As data costs have decreased, data retention and complexity have grown. Organizations have identified the need to capture data and retain it in response to legislation, regulation and opportunity. Has the value of our data increased relative to the growth in data volume?
Growth and Types of Data
There are a growing number of data types. As the complexity grows, so do the data types and ways the data can and should be identified and used. The new ISACA white paper, sponsored by Microsoft, Achieving Data Security and Compliance, takes a great look at how we should be managing our ever-growing data and the lens we should be using. It looks at how organizations are responding to privacy and risk demands from states and governments, and how compliance is not necessarily the path to security. Regulation is ever-growing, and as demands for privacy rise, regulation starts competing with security.
Businesses are pushed to monetize their data and realize a return on their investment. The growth we have seen in our data has not been equal to the growth we have realized through efficiencies. As the push for monetization occurs, organizations with a risk-focused perspective must consider where the responsibility and ownership of the data lies. If monetized, will privacy become an issue as the data ownership continuum grows?
Once again, we come to the point that compliance does not necessarily equal security, so we must search out another method to strengthen the security and privacy of our data. The new white paper seeks out a new method and way to pursue accountability by intertwining identity access management into the fibers of the security function.

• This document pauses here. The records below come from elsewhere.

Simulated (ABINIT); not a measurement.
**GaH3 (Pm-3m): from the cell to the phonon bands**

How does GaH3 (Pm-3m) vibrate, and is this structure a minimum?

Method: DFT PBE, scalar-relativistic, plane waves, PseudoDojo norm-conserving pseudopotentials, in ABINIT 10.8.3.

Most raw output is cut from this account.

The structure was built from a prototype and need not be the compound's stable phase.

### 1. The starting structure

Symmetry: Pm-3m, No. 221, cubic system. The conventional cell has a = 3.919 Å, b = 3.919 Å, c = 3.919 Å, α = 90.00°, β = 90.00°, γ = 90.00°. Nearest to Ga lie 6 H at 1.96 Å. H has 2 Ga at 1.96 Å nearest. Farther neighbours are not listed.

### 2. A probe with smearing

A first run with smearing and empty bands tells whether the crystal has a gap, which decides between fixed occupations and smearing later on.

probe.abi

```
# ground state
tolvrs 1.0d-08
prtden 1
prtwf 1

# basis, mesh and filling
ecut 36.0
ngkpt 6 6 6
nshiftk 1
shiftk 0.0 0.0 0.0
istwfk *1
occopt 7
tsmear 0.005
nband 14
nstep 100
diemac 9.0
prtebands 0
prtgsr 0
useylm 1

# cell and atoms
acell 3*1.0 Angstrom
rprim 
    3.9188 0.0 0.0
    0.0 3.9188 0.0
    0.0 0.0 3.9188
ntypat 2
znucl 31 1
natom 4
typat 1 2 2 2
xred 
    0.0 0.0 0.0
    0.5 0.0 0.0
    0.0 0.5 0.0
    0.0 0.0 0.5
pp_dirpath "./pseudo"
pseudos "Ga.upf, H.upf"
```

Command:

Quickly Changing Environment
Development has been refined to allow organizations to meet quickly changing needs and demands. This has assisted business in meeting operational requirements but has also led to erosion of security measures and increased risk exposure to businesses. These risks are going largely undocumented and are included in the risk appetite of the enterprise.
Data growth has been matched with the growth of data breaches over the past five years and, as the potential target area for organizations grows, so does the opportunity for a breach.
Frameworks and Regulation
While frameworks strive to meet dynamic requirements, they will always trail activity in responding to impacts from today. As with regulation, they are based on historical information. Bad actors do not care about historic-facing regulation, as those opportunities have been eliminated or shrunken significantly by the time the regulation has taken effect. Breaches will seek new weaknesses, and with an ever-changing environment, there is no place for a static solution.
Regulation today is being created by people who do not understand the technology they are seeking to regulate. Briefs and extended explanations will only work for so long, as our technology environments and their complexities grow. Regulation in place today requires “reasonable security.” What does that mean and how will it be defined when you are notified of a massive breach to your organization? Will your stance on what you thought was “reasonable” stand up as a defense?
A New Path Forward
Data privacy alone does not provide meaningful risk mitigation. Can organizations bring data security and data privacy together? According to the data, social engineering and the human element are major gaps in today’s environment and need to be addressed. Are current training requirements meeting and reducing human risk?
Is the next stage of data security and privacy finding a way to give ownership to individuals and make accountability an enterprise-wide exercise rather than the job of a few? The promise of on-premise hardware being eliminated with cloud services has fallen short and we are seeing more organizations adopting a hybrid strategy to meet the demands and requirements that business divisions require.
Opportunity Meets a Solution
Finding a solution that couples a data security and privacy program will be key to the organization of the future.
Prior and current thoughts have been to protect data and push people to the outskirts of the environment and gate their access. However, if we act with a zero-trust posture, we will have to identify who has access to all our data internally and externally. An identity-centric approach to security and compliance acknowledges the importance of the human element in our environment and the greatest weakness we have today.
Neither frameworks nor regulations place people at the center of security and compliance, yet they remain one of the top reasons for breaches. We must understand the human element.
Maturity in this area has been seen in organizations that have created security-focused directory templates and through extensive internal coordination. Monitoring this access with a command center and a new directory will require drastic changes and immense leadership.
We must increase our focus on the identity access component of the environment and how we tie ownership of data and privacy directly to individuals throughout the organization. This only occurs when a thorough data discovery project is undertaken. Data must be identified, classified and tagged to an owner. Creating bins or categories for data, training staff and setting up automation on the classification of data will better shape data retention needs, decrease costs, tie ownership to data and build the company of the future. Make users a security component, not an outsider to the security and privacy strategy.
Policies and procedures are based on regulations and operate in a vacuum. Our fight-or-flight instinct can be used as a security component: “See something, say something.” Make users a key part of the defense strategy, leverage your data in a more powerful way and reduce your potential for a breach.